Sorry, my mind wasn't in gear. I was pointing out how it could work, but
should have pointed out that we of course do the right thing (at least the
C++ parser) and always call characters() if we are not validating.
----------------------------------------
Dean Roddey
Software Weenie
IBM Center for Java Technology - Silicon Valley
[EMAIL PROTECTED]
Norman Walsh <[EMAIL PROTECTED]> on 03/22/2000 11:26:02 AM
Please respond to [EMAIL PROTECTED]
To: [EMAIL PROTECTED]
cc:
Subject: Re: Strange way to handle white spaces during parsing
/ [EMAIL PROTECTED] was heard to say:
| If a DTD is present, its read and the information required to make this
| decision is present. It doesn't require validation, just a check to see
| what type of content model the element has.
I'm not comfortable with that answer at all. I think an option that
ignores "element" whitespace in a non-validating parse is non-standard
and potentially dangerous. Consider:
The XML 1.0 REC, Section 2.10:
An XML processor must always pass all characters in a document
that are not markup through to the application. A validating
XML processor must also inform the application which of these
characters constitute white space appearing in element
content.
I can't think of any way to interpret that such that a
non-validating parse could ignore whitespace.
Consider the following example:
<!DOCTYPE test [
<!ELEMENT a (b+)>
<!ELEMENT b (#PCDATA)>
]>
<a>test<b/> <b/>this! 4 or 5?</a>
Does <a> have four children or five? The answer has to be five.
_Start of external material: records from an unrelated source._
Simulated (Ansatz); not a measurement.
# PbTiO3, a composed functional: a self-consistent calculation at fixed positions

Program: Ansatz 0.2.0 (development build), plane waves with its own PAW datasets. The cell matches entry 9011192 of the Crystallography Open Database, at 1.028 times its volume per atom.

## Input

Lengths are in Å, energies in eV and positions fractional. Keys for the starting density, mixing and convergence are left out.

And what about a document with an external subset that has
parameter entities that cannot be located, so that the DTD is
really half a loaf. Does it ignore whitespace in content models
that it found, but not in others?
Be seeing you,
norm
--
Norman Walsh <[EMAIL PROTECTED]> | As a general rule, the most
http://nwalsh.com/ | successful man in life is the man
| who has the best
| information.--Benjamin Disraeli